10/07/2025
The Original Owner of Inter County
INTER COUNTY MILK TRANSPORT
RON GUEST, OWNER, OPERATOR
SEES MANY CHANGES IN TRUCKING INDUSTRY
by Scott Webster
Enterprise News
January 13, 1982
Ron Guest has come a long way since the days when he drove a coal and ice truck in what used to be Port Credit for $20 per week. Of course, that was in 1929 when a ton of coal fetched about $14.50 and a 50-pound block of ice, cut right from the frozen surface of a nearby river, went for a quarter.
From his office at Inter County Milk Transport Ltd. last week, Mr. Guest recalled his early days as a young trucker. Just a short time before Christmas, the 70-year-old businessman was awarded a certificate by the American Truck Historical Association in recognition of his efforts over the years promoting the trucking industry. Just two years earlier, the Ontario Trucking Association cited Mr. Guest for his 50 years as a trucker by presenting him with a special recognition pin.
“I started driving a truck when I was 18-years-of-age in what is now Mississauga but was Port Credit at that time. I started driving for Victor Skinner Coal and Ice … and was making what was big money in those days.”

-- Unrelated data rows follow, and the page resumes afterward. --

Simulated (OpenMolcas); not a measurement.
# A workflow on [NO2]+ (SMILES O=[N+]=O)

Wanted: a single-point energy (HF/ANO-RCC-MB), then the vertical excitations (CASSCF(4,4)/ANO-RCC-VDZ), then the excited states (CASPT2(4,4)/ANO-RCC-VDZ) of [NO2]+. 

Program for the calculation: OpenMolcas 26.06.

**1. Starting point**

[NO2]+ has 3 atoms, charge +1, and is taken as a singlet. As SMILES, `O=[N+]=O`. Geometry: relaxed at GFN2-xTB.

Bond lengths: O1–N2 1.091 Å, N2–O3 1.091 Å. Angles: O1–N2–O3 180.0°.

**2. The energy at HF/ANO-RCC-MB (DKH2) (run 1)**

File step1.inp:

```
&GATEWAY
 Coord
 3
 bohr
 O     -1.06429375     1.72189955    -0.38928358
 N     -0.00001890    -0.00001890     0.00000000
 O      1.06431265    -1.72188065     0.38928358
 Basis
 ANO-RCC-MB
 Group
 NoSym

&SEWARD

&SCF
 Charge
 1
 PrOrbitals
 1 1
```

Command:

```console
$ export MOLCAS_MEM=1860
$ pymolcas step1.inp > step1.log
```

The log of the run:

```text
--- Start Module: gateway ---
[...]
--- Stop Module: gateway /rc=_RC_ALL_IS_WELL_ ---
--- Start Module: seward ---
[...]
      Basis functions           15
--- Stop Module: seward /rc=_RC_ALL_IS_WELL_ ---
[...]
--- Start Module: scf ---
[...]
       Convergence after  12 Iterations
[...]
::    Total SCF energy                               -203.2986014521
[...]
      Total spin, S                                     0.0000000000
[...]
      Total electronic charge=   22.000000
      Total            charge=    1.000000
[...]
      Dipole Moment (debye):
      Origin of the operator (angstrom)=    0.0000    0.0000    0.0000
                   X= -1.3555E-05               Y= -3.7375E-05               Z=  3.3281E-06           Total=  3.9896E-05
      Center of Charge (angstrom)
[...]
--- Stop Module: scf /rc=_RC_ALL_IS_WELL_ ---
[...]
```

I went to a small dairy in Port Credit in 1932 and that's where I started in the dairy courier business and stayed there until 1946 when I came up here and started Inter County Milk with one truck. My wife did the books and I did the slugging.”
Nearly 36 years later, Mr. Guest and his wife of 40 years, Florence, are still in the business of transporting milk, but that's where any similarity to the company they founded in the post war euphoria ends.
“That first day, on September 13, 1946, I had 26 cans, which would be 2,000 pounds of milk, which wasn't very much to tell you the truth. All I know is that the first year we ended up in the hole. In fact, there were hardly any black and white dairy cattle up in this part of the country then. Today we move around 200 million pounds of milk a year and we haul about ??? million dozen eggs a year. We also handle freight … most of which is All Treat Farm products.
Since it wasn't the proximity to the large dairy herds for which Arthur was chosen, Mr. Guest was asked what prompted him to decide upon this location. At that time, Hanover farmers were becoming increasingly involved in milk production, he explained. Arthur was chosen since it is located approximately midway between Hanover and Toronto, the “largest fluid milk market in Canada.” It was also decided that by locating in Arthur, Inter County Milk would be ideally situated to supply Dominion Dairies plants in Hamilton and London and also the Purity Dairy plant in Windsor.
As it happened, dairy farming gradually shifted eastward in the ensuing years and now plays a major role in the agricultural industry of this area as well.
Another major change is that the free market system has gone the way of the dinosaur and has been replaced with the Ontario Marketing Board which establishes milk prices. “The Ontario Marketing Board buys all the milk in Ontario and they sell it to different plants and they direct us where to take it. We've hauled milk for them right up to Thunder Bay. The dairy industry is in the best shape of any farm related industry. The marketing board is doing a good job,” said Mr. Guest.
“I wouldn't say it's any tougher (today). It's changed dramatically. Then it was all strictly free enterprise but now you've got special government marketing boards … they're farm oriented and farm directed.”
Although Inter County Milk has diversified over the years and now handles eggs and freight, its mainstay remains milk and milk products which Mr. Guest estimates comprises about 80% of his business. “We branched into eggs in '52 when the railways went on strike, but it was just as a service to local farmers to haul their eggs to Toronto … but it kept growing and growing until we decided to get into it full-time.”
Today, Inter County Milk has grown to a 27 man operation and has 38 pieces of equipment, including 22 power units, on the road most of the time. In all, its drivers call upon about 300 area dairy farmers every day to collect milk, which when brought back to the Arthur depot, is re-loaded into large tankers for shipment to the various processing plants.
Each tanker, some of which hold up to 46,500 gallons, is thoroughly washed down and put through a lengthy four-phase cleansing process to sanitize their cargo holds. As a further precaution, samples from each pickup are held for 15 days and then sent to a government testing lab in Guelph for analysis. Regulations also require that each driver be a government registered milk grader.
In addition to Inter County Milk, Mr. Guest is a part owner of Graymar Milk Transport of Markdale. He is a director of the Ontario Trucking Association (OTA) representing the agricultural division for western Ontario. As a trustee for the Ontario Trucking Education Foundation, sponsored by the OTA, he plays a role in the allocation of $70,000 in funds to students for higher education.